Donald Trump moved to remove Federal Reserve Governor Lisa Cook over unproven mortgage-fraud allegations raised by Bill Pulte, director of the Federal Housing Finance Agency. Cook refused to resign, and her lawyer, Abbe Lowell, pledged a lawsuit contesting the President's authority, calling the effort baseless. The dispute is expected to proceed through lower courts and could reach the Supreme Court, which has offered mixed signals about presidential removal powers and treated the Fed as a special case. Congressional Republicans and corporate leaders largely remained silent, while Representative Don Bacon called for due process. The episode follows recent Trump threats against other federal officials and illustrates a pattern of pushing norms until met with pushback.
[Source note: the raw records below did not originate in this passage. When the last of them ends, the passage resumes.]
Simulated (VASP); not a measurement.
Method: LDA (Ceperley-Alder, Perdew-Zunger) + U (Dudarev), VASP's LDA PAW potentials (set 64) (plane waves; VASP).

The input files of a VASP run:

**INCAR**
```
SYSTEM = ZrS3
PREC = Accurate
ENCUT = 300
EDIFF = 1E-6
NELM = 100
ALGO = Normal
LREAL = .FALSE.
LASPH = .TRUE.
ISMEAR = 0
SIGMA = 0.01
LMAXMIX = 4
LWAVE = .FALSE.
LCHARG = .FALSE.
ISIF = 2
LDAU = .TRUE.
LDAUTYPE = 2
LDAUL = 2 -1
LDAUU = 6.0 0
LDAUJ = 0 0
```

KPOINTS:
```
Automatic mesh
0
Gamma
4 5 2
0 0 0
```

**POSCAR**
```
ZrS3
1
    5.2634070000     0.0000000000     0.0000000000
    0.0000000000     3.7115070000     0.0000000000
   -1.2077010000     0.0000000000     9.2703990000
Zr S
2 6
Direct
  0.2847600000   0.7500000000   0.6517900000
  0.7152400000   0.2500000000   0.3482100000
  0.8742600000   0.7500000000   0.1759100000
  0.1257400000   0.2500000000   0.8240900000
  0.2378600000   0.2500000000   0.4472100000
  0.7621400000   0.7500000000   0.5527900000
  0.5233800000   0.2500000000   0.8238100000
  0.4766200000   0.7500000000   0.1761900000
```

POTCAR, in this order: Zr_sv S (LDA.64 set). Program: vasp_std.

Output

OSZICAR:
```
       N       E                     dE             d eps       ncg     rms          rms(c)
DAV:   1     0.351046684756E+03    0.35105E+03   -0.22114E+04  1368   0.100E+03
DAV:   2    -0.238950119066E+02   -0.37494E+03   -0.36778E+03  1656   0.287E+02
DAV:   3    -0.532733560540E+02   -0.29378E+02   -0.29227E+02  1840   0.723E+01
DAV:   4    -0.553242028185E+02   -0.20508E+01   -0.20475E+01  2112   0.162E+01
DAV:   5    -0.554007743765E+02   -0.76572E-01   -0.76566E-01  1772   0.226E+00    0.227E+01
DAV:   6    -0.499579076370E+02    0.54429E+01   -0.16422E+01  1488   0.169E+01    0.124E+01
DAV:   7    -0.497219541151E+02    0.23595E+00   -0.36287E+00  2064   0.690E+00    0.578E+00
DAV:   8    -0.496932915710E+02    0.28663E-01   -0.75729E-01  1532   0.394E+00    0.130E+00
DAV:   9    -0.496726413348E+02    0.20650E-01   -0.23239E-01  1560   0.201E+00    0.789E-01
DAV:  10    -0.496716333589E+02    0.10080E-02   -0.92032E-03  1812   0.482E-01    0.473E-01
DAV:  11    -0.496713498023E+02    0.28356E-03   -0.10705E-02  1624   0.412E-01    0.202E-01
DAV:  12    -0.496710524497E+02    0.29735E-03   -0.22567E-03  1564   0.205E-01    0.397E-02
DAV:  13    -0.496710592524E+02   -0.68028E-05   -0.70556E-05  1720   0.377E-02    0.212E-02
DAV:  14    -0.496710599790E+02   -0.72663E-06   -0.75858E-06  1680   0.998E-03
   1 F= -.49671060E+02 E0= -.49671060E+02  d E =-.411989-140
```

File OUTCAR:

On Monday night, Cook said she wouldn't resign, and on Tuesday, her lawyer, Abbe Lowell, said she will file a lawsuit challenging Trump's authority to force her out, adding that the attempted ouster "lacks any factual or legal basis." The standoff will go through the lower courts and may well end up before the Supreme Court, which previously has issued mixed signals about the limits of the President's power.
Over the years, of course, we have learned to expect abject submission from Trump's G.O.P. quislings on Capitol Hill. In this instance, the only murmur of protest came from Representative Don Bacon, of Nebraska, who isn't running for reƫlection. Bacon said that Cook was entitled to due process and, referring to the President, stated the obvious: "This is his way to gain control of the Fed."
The failure of Wall Street and corporate leaders to register any immediate protests demands more comment. Whether Trump is described as a would-be-dictator, a Mob boss, or a reckless gambler is largely a matter of semantics from an economic perspective. In practical terms, his modus operandi is to push things as far as he can, regardless of laws or existing norms, until he receives powerful pushback. When there is no pushback, he keeps pushing.